The Parser is a microservice component, that extracts product attributes from a webpage using shop rules. The microservice is written in Java and uses the Spring framework. It has no REST interface.
To run the microservice it is required to set up the following:
-
MongoDB
The MongoDB is used to store extracted product attributes (in the database named 'parsedOffers' and collection named after shopID). -
RabbitMQ
The Parser consumes HTML pages from a RabbitMQ. -
ShopRulesGenerator The Parser requests shop specific rules from the SRG and uses them to extract data from crawled pages.
- MONGO_IP: The IP of the MongoDB instance.
- MONGO_PORT: The port of the MongoDB instance.
- MONGO_BRIDGE_USER: The username to access the MongoDB.
- MONGO_BRIDGE_PW: The password to access the MongoDB.
- RABBIT_IP: The IP of the RabbitMQ.
- RABBIT_PORT: The port of the RabbitMQ.
- RABBIT_USER: The username to access the Rabbit MQ.
- RABBIT_PW: The password to access the RabbitMQ.
- waitIfThreadCapacityReachedInMilliseconds: The time that the Parser will wait before fetching next message from RabbitMQ (only if queue capacity of internal threadpool is exceeded).
- corePoolSize: Amount of CPU Cores which should be used during generation.
- maxPoolSize: Max amount of running threads at the same time.

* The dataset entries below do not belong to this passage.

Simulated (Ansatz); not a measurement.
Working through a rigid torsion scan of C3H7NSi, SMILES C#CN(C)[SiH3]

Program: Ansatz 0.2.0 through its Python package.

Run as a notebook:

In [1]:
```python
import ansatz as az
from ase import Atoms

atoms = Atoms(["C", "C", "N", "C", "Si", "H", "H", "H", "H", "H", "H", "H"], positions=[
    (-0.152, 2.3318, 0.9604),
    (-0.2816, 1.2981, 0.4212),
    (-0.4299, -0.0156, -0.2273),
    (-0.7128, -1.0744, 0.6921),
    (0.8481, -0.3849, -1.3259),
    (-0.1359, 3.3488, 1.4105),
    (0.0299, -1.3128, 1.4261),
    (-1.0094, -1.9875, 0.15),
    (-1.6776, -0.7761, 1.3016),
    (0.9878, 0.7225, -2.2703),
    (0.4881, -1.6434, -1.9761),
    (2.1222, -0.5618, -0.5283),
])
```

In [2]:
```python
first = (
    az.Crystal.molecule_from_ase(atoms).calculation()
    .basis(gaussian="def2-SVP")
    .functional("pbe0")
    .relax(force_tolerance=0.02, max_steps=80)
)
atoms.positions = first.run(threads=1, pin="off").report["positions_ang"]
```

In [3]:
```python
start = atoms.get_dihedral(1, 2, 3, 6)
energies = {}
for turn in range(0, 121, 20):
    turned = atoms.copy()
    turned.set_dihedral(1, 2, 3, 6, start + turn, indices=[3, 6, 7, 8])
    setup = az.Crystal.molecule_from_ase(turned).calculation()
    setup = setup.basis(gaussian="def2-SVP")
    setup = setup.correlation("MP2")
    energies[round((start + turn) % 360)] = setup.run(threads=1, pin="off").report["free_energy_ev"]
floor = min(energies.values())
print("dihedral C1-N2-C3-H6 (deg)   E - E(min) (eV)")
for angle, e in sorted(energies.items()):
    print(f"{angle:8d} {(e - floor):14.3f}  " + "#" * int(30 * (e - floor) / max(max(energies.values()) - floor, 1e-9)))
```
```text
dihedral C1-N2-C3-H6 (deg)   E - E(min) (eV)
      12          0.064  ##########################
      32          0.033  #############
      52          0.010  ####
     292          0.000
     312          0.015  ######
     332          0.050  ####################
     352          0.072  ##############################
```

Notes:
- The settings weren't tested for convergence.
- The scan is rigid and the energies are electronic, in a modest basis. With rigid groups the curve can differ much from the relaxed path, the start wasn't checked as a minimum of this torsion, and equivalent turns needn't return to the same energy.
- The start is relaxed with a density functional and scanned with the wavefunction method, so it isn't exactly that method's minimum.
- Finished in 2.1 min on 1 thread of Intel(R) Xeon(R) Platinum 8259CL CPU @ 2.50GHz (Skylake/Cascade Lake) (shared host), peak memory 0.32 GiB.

- queueCapacity: Max amount of waiting tasks to ShopRulesGenerator.
-
Parser get an HTML page with shop ID from the Rabbit MQ.
-
Parser send a request to ShopRulesGenerator to get shop rules for the current shop ID.
-
When Parser get shop rules from the ShopRulesGenerator, it can extract product attributes from the HTML.
-
After extracting product attributes Parser saves these in Mongo DB.